Here is a series of psychometric tools we have been developping, adapting, or revising:
- SODDQ (Self–Other Distinction Difficulties Questionnaire):
A multidimensional self-report instrument designed to assess difficulties individuals may experience in distinguishing between their own and others’ internal states. The questionnaire captures a range of everyday situations involving confusion, blending, or misattribution of thoughts and emotions, and is structured to reflect different facets of these experiences (e.g., biases toward one’s own perspective or toward others’ states). It is currently being validated in English, French, Dutch, German, Czech, and Italian. - ToMi (Theory of Mind Inventory) from Hutchins et al. 2021
We adapted in French for adolescents and adults this questionnaire assessing individual differences in theory of mind abilities in daily life. It focuses on how individuals understand, interpret, and predict others’ mental states, including beliefs, intentions, and emotions. - BOSK (Battery of Other- and Self-Knowledge): An internet-based battery combining 12 complementary measures to assess different facets of how individuals represent and access knowledge about themselves and a close other. The battery integrates: (1) cognitive tasks (e.g., meta-cognition, episodic fluency, recognition memory, source memory), (2) psychosocial paradigms (e.g., self-complexity sorting task), (3) self-report measures of self-awareness. The BOSK is grounded in theoretical models of autobiographical memory and self-representation, and aims to characterize multiple components of self- and other-knowledge without relying solely on accuracy-based metrics
- TSSS (Testing Situational States Scale): A brief self-report scale assessing transient, situational states that may have influenced participants’ responses in a preceding task. It captures momentary factors such as attention, fatigue, emotional state, and motivation. The TSS is administered immediately after task completion to reflect the participant’s state during performance.

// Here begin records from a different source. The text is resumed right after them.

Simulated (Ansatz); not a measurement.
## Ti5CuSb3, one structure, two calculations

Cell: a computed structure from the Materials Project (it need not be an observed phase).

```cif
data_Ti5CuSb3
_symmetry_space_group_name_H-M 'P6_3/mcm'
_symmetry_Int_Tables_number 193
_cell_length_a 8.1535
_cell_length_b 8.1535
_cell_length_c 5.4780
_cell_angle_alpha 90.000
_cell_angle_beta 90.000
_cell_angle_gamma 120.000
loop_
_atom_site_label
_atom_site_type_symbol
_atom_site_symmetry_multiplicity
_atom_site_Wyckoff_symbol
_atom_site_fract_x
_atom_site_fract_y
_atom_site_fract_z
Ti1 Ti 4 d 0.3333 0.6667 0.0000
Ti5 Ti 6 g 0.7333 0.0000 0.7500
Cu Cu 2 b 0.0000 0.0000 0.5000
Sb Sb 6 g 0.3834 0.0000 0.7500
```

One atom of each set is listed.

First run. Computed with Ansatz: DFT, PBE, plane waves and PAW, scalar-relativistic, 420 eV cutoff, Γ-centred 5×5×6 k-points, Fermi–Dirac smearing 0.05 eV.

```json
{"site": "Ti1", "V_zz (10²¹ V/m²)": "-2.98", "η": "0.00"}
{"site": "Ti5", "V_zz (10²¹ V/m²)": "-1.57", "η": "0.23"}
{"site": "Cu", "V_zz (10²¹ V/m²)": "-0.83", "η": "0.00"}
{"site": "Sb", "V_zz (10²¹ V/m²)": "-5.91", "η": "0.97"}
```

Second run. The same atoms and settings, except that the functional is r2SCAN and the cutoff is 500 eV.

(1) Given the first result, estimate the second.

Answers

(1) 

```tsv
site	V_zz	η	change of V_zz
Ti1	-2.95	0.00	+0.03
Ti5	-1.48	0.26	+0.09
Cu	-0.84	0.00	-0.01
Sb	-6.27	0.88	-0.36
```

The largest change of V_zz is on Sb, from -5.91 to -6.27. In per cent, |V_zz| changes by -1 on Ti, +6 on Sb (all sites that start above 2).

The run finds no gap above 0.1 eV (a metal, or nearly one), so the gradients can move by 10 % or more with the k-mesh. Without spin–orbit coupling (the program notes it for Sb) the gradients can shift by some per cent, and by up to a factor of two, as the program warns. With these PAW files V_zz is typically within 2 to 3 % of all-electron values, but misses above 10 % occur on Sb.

It is designed to complement behavioural measures by indexing state-dependent variability. This allows researchers to distinguish temporary influences from more stable individual differences. It provides a simple and efficient way to account for contextual noise in experimental data. - Revised Emotional Egocentricity Bias task (EEB; MRI-compatible) from Silani et al. 2013 : A visuo-tactile perspective-taking paradigm designed for neuroimaging contexts. The task induces congruent and incongruent emotional states between two individuals and measures the extent to which one’s own affect biases judgments about another’s experience.
The revised version involves parameter optimization, as well as development and validation of new stimulus sets, to improve sensitivity and experimental control. - FEEB (Food-based Emotional Egocentricity Bias; belgian version) from Fjaellingsdal et al. 2025: We adapted fro Belgium this now EEB behavioural paradigm where the self- and others’ emotions are food-related.
- Unfair Card Picking Game: A deceptive emotion induction paradigm involving two players selecting cards from a shuffled pair. The task systematically generates distinct emotional states depending on the outcome, including anger, shame, guilt, and mild joy. It is used to experimentally manipulate emotional contexts in a controlled yet interactive setting.
- Level 1 Visual Perspective Taking (VPT) from Samson et al. 2010:
We modified this behavioural task assessing the ability to determine what another agent can see. Participants view scenes where their own perspective may be congruent or incongruent with that of another agent. They are asked to judge either their own or the other’s visual perspective.
The task measures interference effects when the two perspectives conflict. Key indices include altercentric interference, egocentric interference, self-other distinction (conflict or congruency effect), and self-other priority (focus or perspective effect).